Crème fraîche is sold ready to use but can also be made at home. When purchased, it is more expensive than sour cream and slightly more expensive than high-quality heavy cream.

Crème Fraîche vs. Sour Cream

Crème fraîche and sour cream can often be used interchangeably in recipes with similar but not identical results. Crème fraîche is less tangy and often less thick than sour cream, with a much higher fat content and therefore richer taste. This makes it popular for topping desserts like apple tarts, while plain sour cream is too tart for many palettes. Sour cream's thickness and flavor make it a good option for decidedly savory dishes like dips and tacos, but can also add a nice contrast to baked goods like sour cream pound cake. It often contains stabilizers, which crème fraîche typically lacks.

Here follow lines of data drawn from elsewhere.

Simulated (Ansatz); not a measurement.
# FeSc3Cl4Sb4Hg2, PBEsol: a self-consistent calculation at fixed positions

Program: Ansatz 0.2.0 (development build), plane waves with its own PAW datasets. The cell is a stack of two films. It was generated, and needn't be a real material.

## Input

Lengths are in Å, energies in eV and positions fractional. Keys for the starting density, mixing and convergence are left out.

How to Cook With Crème Fraîche

Crème fraîche can be used as-is for a number of dishes or can be whipped so that it better resembles whipped cream. This is a nice option for dessert applications such as topping pies or cakes. You can also make your own crème fraîche at home using heavy cream and a small amount of buttermilk. After heating the cream and adding the buttermilk, the mixture is left to sit at room temperature overnight to thicken.

What Does It Taste Like?

Crème fraîche has a richness similar to heavy cream and a tanginess similar to sour cream or yogurt. It lacks the bite of sour cream, making its subdued flavor more easily applicable to an assortment of sweet and savory dishes. It can vary in thickness, but is thicker than heavy cream and less thick than sour cream. It has a luxurious texture and mouthfeel thanks to its high fat content. Crème fraîche compliments a variety of flavors nicely, from sweet fruit to mild fish to fresh herbs.

Crème Fraîche Substitute

Depending on the recipe, there are a few good substitutes for crème fraîche. Marscapone cheese is a good option if you're seeking a less tangy flavor, especially in desserts. You may need to add a bit of milk or heavy cream to thin the cheese a bit, depending on the use, and a small amount of lemon juice can be added to add tartness. Mexican crema is very similar to crème fraîche but tends to be thinner. Use it in dishes where the thickness is not an issue. Sour cream is a natural swap in cool or warm sauces and dips, just keep in mind it is tarter and contains less fat. Yogurt can also be used with a similar caveat.

Note that crème fraîche is sometimes called for in sauce and soup recipes and cooked over high heat. Because crème fraîche has a high fat content, it will not curdle. When swapping for other ingredients, you may want to add them when the mixture is cooking at a lower heat to prevent curdling.

Crème Fraîche Recipes

Crème fraîche can be utilized in a variety of ways in both sweet and savory dishes. Try using it to top desserts, to make a decadent dip, in sauces for fish and meat, or to add creaminess to soups, pastas, and potatoes.

Where to Buy Crème Fraîche

Look for crème fraîche in the dairy aisle at fine supermarket and groceries. Although it isn't uncommon to find in your local grocery store, it is a bit of a specialty item. It's more likely to be found in gourmet markets and cheese shops. Look for it in plastic tubs similar in size and shape to sour cream. Several good brands are imported from France, but a number of high-quality American dairies and cheese makers produce their own. Try a few different brands to find your favorite.

Storage

The shelf life of crème fraîche will vary depending on if any preservatives have been added. An unopened container will keep for about eight weeks in the fridge—double check the sell by date before purchasing. Once opened, store crème fraîche in the refrigerator in its original container with the lid on tight. It will keep for a week or two. If any mold appears, discard immediately.

Nutrition and Benefits

Since crème fraîche is a dairy product, it contains the essential mineral calcium. However, it is especially high in fat, with a one-ounce serving containing 7 grams of saturated fat, or 35 percent of the recommended daily value. It's best to enjoy the richness of crème fraîche in moderation.